Written: September 14, 2012
I have earlier characterized the proposed Constitutional Amendment that will be on the November 6 ballot as "catastrophic". Here is why: From my perspective as a Professor of Law at the John Marshall Law School since 1975, and as a member of the research staff during the 1970 Constitutional Convention, my conclusions are:
1. The Amendment is very long and includes a number of new concepts and terms which have not been interpreted by anyone.
2. The greatly increased volume of litigation would further burden our judicial system and cause uncertainty.
3. The three-fifths required for pension decisions for all local units of government, including all school districts, imposes an unnecessary mandate on them, and I do not see how compliance for 7,000 governmental entities could be recorded or provide any precedent value. This issue is so immense that a new bureaucracy would have to be hired to monitor, referee and record countless votes, meetings and issues.
4. There is a very adroitly constructed sentence in the Amendment which would allow the General Assembly to further restrict the ability to provide a "benefit increase", "emolument increase", or "beneficial determination". It is unclear what this portends.

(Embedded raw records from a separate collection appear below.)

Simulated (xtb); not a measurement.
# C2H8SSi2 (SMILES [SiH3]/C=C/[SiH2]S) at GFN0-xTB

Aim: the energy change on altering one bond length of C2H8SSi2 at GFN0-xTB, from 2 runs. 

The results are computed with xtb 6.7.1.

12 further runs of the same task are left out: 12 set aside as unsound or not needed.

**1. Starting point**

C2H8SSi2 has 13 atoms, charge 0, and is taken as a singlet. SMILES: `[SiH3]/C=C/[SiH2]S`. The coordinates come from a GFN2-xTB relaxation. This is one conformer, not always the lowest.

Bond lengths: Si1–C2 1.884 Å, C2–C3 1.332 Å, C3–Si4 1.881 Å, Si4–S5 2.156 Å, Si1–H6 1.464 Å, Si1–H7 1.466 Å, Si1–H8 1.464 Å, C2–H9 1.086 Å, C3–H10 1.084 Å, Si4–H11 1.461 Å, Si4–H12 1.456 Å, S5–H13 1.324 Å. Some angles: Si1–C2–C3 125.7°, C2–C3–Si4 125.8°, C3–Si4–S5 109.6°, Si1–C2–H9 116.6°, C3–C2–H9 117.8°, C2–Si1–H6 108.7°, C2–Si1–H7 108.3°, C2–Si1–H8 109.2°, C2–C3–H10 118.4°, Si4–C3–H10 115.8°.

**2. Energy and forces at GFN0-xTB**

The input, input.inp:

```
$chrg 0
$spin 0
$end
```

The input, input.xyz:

5. Article XIII, Section 5 of our Constitution (adopted in 1970) had as its purpose the safeguarding of the pensions of public employees. The above underlined change being proposed by this Amendment appears to be an attempt to circumvent or abolish those protections. For example, it is possible that a cost-of-living adjustment could be eliminated if this Amendment passes. In conclusion, this proposed Constitutional Amendment does nothing for the State's pension-funding problem. However, it creates many new problems and, if approved, would, in my opinion, be a catastrophe for Illinois. It should be rejected by the voters of our State.